Do you have to operate criminally to be a property developer in New York?

I have been told that it is basically impossible to accomplish anything in New York, in terms of buying land, developing land, managing your property, etc. unless you get in bed with the mafia and corrupt politicians.

Is this accurate?

I’m sorry I don’t know that about New York.

However I think it’s important to know about the person who told you this.
Do they have any knowledge or expertise in the subject?

Real estate, yes, life in New York, no, running a criminal enterprise, no.

Mafia is way down from what they used to be in NYC and elsewhere. Many of them went to prison during the crackdown in the 80s and after that. Don’t think they have nearly as much power in construction as they had.

This article describes how Russian money bailed Trump out when he was a financial pariah. Joel Ross, described in the quote below as ‘a long-established investment banker in Manhattan’, said that ‘Trump is not much different than most of the NY real estate developers,’ but stops short of saying that criminal activity is necessary.

Yep. And all the gambling in Las Vegas is linked to organized crime too! SIGH

There’s a reason regulatory agencies are created.

In case I wasn’t clear in my post above. If the OP is correct, someone opposing Trump or any other other politician with ties to New York real estate or development would be quickly exposed.
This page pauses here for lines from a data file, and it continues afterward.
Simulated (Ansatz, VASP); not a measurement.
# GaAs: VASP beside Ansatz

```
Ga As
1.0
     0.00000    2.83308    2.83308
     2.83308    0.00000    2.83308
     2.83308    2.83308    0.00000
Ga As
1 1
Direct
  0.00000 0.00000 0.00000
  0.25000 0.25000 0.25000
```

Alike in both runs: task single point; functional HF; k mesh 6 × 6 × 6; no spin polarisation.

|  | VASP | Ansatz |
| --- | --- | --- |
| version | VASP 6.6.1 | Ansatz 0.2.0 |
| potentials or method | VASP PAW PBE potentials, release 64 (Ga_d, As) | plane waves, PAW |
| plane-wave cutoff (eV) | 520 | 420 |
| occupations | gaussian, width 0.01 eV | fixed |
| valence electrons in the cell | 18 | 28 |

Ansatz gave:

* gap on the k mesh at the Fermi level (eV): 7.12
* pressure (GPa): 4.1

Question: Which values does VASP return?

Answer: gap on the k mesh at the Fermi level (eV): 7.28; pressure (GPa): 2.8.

I don’t see any way for this to avoid becoming a debate. Off to GD.

Well, the mafia has been neutered and now the government takes over those tasks.

If you need a building permit to make improvements on your home, you have to grease some government palms. Otherwise you’ll never get a permit or the paperwork will either stall or disappear, but they will make you jump through numerous hoops so that they can torture you along the way. Each completed demand still leaves you without a building permit.

However, a little monetary “encouragement” goes a long way. In some cases, you just go ahead with your plans without the city’s blessing and apologize later. Just make sure you have an appropriate number of $100 bills in an envelope to go along with your mea culpas when the building officials arrive.

I’m relating my sister-in-law’s protracted efforts to build a room on the roof of her Brooklyn home about 10 years ago. She first went about it the way you would expect - above board and legal. Very naive on her part. She got delays and run-arounds. A year or so later she finally wised up. People expect incentives; meet their expectations and things start to happen and they turn a blind eye to your sins.

With bigger buildings and high profile real estate dealings, the stakes are high. No need to settle for smaller bribes there, I imagine.